I was at the International Media Centre at Robson Square this week picking up my Olympic accreditation and witnessed, within three minutes, both the stupidity and ecstasy of the Games.

First, the stupidity: I had gone outside, with one of our reporters, to check on our broadcast location.

It has a good view over the square, which has been transformed into a winter wonderland of excitement, complete with skating rink, Olympic murals and thousands of lights. A zip-line will take thrill-seekers across Robson Street.

As we were standing on the broadcast platform, two young people dressed in official garb came by and began using masking tape to cover anything that resembled a logo.

Not big logos. But teeny-tiny logos, such as two-centimetre-high marks on the inside of the canopies. These weren't so much logos as the names of the maker of the tents. Small battery packs were censored. Any name that wasn't an official sponsor was obliterated.

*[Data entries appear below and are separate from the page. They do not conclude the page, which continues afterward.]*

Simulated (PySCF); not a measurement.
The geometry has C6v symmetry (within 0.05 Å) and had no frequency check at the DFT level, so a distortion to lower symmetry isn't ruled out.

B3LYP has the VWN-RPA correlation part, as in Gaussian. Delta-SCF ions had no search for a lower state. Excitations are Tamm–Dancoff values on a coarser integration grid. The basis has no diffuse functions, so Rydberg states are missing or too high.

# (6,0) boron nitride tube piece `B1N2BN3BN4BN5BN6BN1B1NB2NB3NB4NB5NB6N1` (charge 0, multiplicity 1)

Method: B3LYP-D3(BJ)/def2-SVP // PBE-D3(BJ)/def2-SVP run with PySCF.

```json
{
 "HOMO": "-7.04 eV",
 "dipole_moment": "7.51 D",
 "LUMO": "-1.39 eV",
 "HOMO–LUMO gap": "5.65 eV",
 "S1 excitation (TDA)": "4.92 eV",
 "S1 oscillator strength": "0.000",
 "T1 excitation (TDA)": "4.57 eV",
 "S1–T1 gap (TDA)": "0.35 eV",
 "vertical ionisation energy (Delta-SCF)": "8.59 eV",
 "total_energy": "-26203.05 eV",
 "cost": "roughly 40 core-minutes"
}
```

The kids were working for the Olympic Secretariat, a name that fills me with dread. It has a Soviet ring about it, like the Central Commissariat. The party shall dictate everything. Do not doubt us.

It turned out the site was to be inspected the following day by members of the International Olympic Committee. It had to be, in Olympic parlance, "clean."

It all felt like overkill. Yes, protect the sponsors, but this was taking it to ludicrous lengths. The IOC feels too often like the Politburo. The Boxing Kangaroo flag flap at the Athlete's Village shows they don't have a sense of humour.

A few minutes earlier, I'd witnessed the positive vibe of the Games. Mary McNeil, the minister of state for the Olympics, was standing outside a door at the media centre, checking her BlackBerry.

I walked up and said hello. I've known her for many years and always liked and respected her. She's a smart and immensely capable woman, but a rookie MLA thrown into a tough portfolio.

She is also the minister in charge of the Olympic Secretariat. I guess that makes her Big Sister.

McNeil told me she had been in Powell River the previous evening for ceremonies as the torch passed through town. It was, she said, one of the most memorable evenings of her life.

The crowd was the biggest ever to gather in the town. Local native bands were front and centre in the celebrations. "They even cheered me," she said, delighted, noting it's an NDP riding.

"You know, I've never felt so proud to be a Canadian," McNeil said. And she meant it. It wasn't political-speak. Everywhere, as this torch moves across this country, there's an outpouring of pride and joy.

As the torch went by Squamish Thursday, people were singing O Canada in the streets. The crowds are growing by the day. If you aren't touched by that Royal Bank ad showing the flame moving across the country, uniting us all, then you have veins of ice.

There is a buzz in downtown Vancouver that I haven't witnessed in years.

But yes, these are Games of truly mixed emotions. We know the Vancouver Olympics only have 50 per cent support in this province, though that will likely grow over the next few weeks.

We in the media have done, I think, a balanced job of showing the good and bad of the Games, neither becoming overly jingoistic nor negative naysayers. We've given room for the boosters and the protesters.

We've shown those who have been hurt by the Games and those who have been helped. We've told the heroic stories, and documented official heavy-handedness. We've doggedly reported the costs, and hidden costs, of the Olympics to the taxpayers.

We've told how Vancouver and the suburbs will be transformed into a wondrous array of free pavilions and live entertainment sites and we've reported how Olympic road rage is now de rigueur in this increasingly suffocating city.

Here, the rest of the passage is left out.